Monte Carlo Tree Search
The basic MCTS strategy does not use a heuristic evaluation function. Instead, the value of a state is estimated as the average utility over a number of simulations of complete games starting from the state. A simulation (also called a playout or rollout) chooses moves first for one player, than for the other, repeating until a terminal position is reached.
To get useful information from the playout we need a playout policy that biases the moves towards good ones. For Go and other games, playout policies have been successfully learned from self-play by using neural networks.
Need to balance exploration of states that have had few playouts, and exploitation of states that have done well in past playouts, to get a more accurate estimate of their value.
Montecarlo does that maintaining a search tree and growing it on each iteration of the following four steps:
- Selection: It descends the game tree selecting successors using a selection policy until either a node with an unexpanded branch or a leaf is reached
- Expansion: We grow the search tree by generating a new child of the selected node.
- Simulation: We perform a playout from the newly generated child node, choosing moves for both players according to the playout policy. These moves are not recorded in the search tree.
- Backpropagation: We now use the result of the simulation to update all the search tree nodes going up to the root.
UCB1
UCB1(n) is a common solution to balance exploration and exploitation in MCTS. The node with the largest UCB1(n) is selected where UCB1(n) is: $$UCB1(n) = \frac{U(n)}{N(n)}+C \cdot \sqrt{\frac{log(N(Parent(n))}{N(n)}}$$
- $U(n)$: Utility of node $n$ (number of wins)
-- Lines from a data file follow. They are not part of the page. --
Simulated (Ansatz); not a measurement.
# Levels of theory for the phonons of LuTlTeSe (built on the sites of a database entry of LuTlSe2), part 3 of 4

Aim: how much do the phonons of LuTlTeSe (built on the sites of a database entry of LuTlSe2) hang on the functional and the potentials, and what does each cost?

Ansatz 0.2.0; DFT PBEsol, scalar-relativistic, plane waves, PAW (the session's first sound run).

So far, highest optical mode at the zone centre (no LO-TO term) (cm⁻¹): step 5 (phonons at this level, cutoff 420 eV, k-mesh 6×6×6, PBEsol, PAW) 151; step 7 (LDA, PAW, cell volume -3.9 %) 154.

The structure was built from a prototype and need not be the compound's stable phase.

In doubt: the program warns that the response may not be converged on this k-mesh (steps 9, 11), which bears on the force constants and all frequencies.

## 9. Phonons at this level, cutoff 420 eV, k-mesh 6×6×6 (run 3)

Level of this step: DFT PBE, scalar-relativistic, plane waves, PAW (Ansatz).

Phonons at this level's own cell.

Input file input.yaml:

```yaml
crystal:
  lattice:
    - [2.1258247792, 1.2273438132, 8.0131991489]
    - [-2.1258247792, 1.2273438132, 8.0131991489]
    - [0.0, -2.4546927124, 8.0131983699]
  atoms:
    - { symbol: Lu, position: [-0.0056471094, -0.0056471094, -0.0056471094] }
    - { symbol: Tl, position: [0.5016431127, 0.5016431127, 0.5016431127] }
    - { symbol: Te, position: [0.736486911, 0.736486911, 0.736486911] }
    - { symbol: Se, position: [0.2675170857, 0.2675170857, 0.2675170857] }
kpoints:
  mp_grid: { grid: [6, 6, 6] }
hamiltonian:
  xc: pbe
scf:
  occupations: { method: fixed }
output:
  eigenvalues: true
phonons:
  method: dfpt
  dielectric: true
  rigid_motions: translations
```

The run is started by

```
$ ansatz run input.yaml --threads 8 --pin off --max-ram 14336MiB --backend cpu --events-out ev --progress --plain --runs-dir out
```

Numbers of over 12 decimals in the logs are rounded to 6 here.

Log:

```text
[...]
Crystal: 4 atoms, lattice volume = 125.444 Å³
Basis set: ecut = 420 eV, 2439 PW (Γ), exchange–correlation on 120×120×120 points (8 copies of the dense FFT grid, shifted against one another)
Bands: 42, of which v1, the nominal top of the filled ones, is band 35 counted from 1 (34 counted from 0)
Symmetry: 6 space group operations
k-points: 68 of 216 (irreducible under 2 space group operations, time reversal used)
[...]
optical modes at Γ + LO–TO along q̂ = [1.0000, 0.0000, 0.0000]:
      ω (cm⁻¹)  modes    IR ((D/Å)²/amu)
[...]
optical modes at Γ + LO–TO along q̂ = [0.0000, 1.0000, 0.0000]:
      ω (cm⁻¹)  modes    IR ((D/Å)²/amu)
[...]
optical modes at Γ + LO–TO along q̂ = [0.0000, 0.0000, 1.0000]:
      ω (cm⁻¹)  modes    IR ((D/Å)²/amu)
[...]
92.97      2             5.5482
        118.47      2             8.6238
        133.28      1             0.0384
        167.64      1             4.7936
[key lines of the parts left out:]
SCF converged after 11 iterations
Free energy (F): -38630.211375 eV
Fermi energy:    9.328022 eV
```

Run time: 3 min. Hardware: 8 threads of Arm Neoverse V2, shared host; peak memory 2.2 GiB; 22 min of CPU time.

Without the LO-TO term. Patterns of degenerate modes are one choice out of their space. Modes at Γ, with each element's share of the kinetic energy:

- $N(n)$: Number of simulation involving $n$
- $Parent(n)$: Number of simulation involving the parent of $n$
- $C$: Exploration parameter
Exam questions
2018 02 22 Q3
Clarify the main ideas underlying Monte Carlo Tree Search (MCTS): explain what MCTS is, what it is used for, and describe its main features.
Solution
MCTS is a method for finding optimal solutions by randomly sampling the solution space and building a search tree accordingly. For example, it is used in games with very large configuration spaces. MCTS works by iterating four steps, as shown in the figure:
- selection: a child selection policy is recursively applied to descend through the tree until the most urgent expandable node is reached (a node is expandable if it represents a nonterminal state and has unexpanded children),
- expansion: one (or more) child nodes are added to expand the tree, according to the available actions,
- simulation: a simulation is run from the new node(s) according to the default policy to produce an outcome,
- backpropagation: the simulation result is “backed up” (i.e., backpropagated) through the selected nodes to update their statistics.
Tree policy selects or creates a leaf node from the nodes already contained within the search tree (selection and expansion). Default policy plays out the problem (game) from a given non-terminal state to produce a value estimate (simulation).